We reject defendant's alternative contention that defense counsel was ineffective in failing to preserve his MRTA issue. For a single error or omission in an otherwise competent performance to rise to the level of ineffective assistance of counsel, the error or omission "must typically involve an issue that is so clear-cut and dispositive that no reasonable defense counsel would have failed to assert it, and it must be evident that the decision to forgo the contention could not have been grounded in a legitimate trial strategy" (People v McGee, 20 NY3d 513, 518 [2013]). That standard is not met where the success of an omitted argument "depended on the resolution of novel questions . . . or when . . . there was no clear appellate authority supporting the argument the defendant claims that counsel should have made" (People v Hayward, 42 NY3d 753, 756 [2024] [internal quotation marks omitted]).

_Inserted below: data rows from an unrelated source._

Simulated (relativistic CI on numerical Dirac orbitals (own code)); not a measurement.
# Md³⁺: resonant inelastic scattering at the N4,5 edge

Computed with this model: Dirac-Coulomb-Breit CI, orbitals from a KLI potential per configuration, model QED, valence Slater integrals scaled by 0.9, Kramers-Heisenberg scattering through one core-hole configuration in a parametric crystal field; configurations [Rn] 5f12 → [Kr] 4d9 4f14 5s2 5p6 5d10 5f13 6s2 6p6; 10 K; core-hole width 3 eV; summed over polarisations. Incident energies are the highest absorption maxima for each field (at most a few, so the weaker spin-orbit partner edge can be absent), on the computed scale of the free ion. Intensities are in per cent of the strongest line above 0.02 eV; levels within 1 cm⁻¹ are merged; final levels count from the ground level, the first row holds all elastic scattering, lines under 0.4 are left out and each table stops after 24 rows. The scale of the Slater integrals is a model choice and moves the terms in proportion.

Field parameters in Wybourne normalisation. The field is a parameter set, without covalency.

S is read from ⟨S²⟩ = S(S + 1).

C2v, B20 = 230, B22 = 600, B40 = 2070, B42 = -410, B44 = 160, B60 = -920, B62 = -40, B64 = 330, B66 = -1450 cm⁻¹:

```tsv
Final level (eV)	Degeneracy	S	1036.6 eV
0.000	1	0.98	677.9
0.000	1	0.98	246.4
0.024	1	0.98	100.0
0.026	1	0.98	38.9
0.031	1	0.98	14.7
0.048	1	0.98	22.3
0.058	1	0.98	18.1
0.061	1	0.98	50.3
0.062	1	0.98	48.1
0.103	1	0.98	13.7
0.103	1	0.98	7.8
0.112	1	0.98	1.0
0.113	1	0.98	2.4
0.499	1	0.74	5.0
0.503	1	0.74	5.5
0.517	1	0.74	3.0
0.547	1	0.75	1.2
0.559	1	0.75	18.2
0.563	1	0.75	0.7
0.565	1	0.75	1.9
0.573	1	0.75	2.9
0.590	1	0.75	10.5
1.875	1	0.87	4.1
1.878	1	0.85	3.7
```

Here, during the pendency of defendant's case at the trial level, there was no appellate authority supporting his current contention that Penal Law § 222.05 (3) applied in this procedural context, i.e., where the search took place before the statute's enactment but the suppression hearing occurred after enactment. As of this writing, the only such authority is People v Martin (242 AD3d 18, 21-22 [3d Dept 2025]), a 3-2 decision issued by the Third Department more than three years after defendant pleaded guilty (cf. People v Fasoli, 242 AD3d 900, 901-902 [2d Dept 2025]).

In fact, prior to defendant's plea, the Second Department rejected a claim that Penal Law § 222.05 (3) applied retroactively to invalidate searches that were lawful when undertaken (see People v Babadzhanov, 204 AD3d 685, 687 [2d Dept 2022], lv denied 38 NY3d 1069 [2022], denied reconsideration 39 NY3d 939 [2022]), a position later affirmed by the Court of Appeals (see Pastrana, 41 NY3d at 29-30; see also People v Vaughn, 203 AD3d 1729, 1730 [4th Dept 2022], lv denied 38 NY3d 1036 [2022]). Thus, even assuming, arguendo, that we would now agree with the majority in Martin that section 222.05 (3) applies to pre-enactment searches where the resulting suppression hearings are held post-enactment, it cannot be said that defense counsel was ineffective in failing to advance before the motion court what was then a novel argument (see generally People v Watkins, 42 NY3d 635, 640 [2024], cert denied 604 US &mdash, 145 S Ct 459 [2024]).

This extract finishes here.